Is the Reggio Emilia approach to preschool education unique?

Is the Reggio Emilia approach to preschool education unique?

An engaging learning landscape filled with play is the Reggio Emilia way.

Preschoolers engage in creative play to make connections between what they already understand and their surrounding environment. Simply said, play is the work of young children. The best preschools and daycares organize their day around the framework of play. Early childhood educators engage their students to develop and grow through enriching play experiences. Creative play also develops the necessary skills to be prepared for later learning. To enter a busy preschool classroom is to realize children thrive when their learning environment allows creative exploration. Who determines the direction and materials in the learning environment is what makes the Reggio Emilia approach to preschool education unique.

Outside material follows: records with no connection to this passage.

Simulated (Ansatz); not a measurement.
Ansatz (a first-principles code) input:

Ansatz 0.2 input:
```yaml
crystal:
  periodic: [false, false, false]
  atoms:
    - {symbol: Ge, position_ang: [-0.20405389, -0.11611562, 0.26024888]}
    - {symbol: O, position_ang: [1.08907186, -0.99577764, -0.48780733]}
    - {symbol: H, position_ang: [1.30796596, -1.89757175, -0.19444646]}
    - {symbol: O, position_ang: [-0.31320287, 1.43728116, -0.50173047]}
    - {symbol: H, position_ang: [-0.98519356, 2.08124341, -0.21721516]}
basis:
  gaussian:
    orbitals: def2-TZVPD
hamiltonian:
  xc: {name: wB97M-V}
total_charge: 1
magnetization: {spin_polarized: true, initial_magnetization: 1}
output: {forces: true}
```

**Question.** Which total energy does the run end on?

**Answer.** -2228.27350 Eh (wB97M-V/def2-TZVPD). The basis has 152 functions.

Most preschool and daycare programs organize around a prepared curriculum. Early childhood educators decide which activities should be introduced to their students organized around a school calendar year. Sometimes it appears we teach preschool from holiday to holiday. In a Reggio Emilia classroom, however, there is “not a pre-set curriculum, but a process of inviting and sustaining learning.”

The teacher serves as the facilitator by having resources at hand to enhance learning through play. The teacher is guided by a keen understanding of young children in general, but also uses careful observation and dialogue with each child. The Reggio Emilia theory suggests children are active participants who are assumed to have “an interest in constructing their learning.” This close relationship allows children to steer the direction of their learning.

Other key components are found in Reggio Emilia based programs.  Children, parents and educators join together in the process of learning. “For children to learn their well-being has to be guaranteed. Such well-being is connected with the well being of parents and teachers.” Both indoor and outdoor environments are carefully arranged. The learning environment must offer a balance between large group, small group, child-directed and teacher facilitated activities.  


The learning environment is referred  to as the child’s “third teacher.” Each staff includes an atelierista, a teacher with a background in visual arts. A fully equipped arts studio is an integral part of learning environment. In the atelier, the children explore “the whole cognitive/symbolic expression involved in the process of learning.”

No need to rethink your classroom just yet. You may already be a Reggio Emilia theorist. A perfect example would be when you set out the blocks and trucks for creative play. But somehow, all the blocks end up in housekeeping. Together, the children design and build an elaborate castle using teamwork. When this type of cooperative engagement occurs in your classroom, you have just experienced a Reggio Emilia moment of pure play.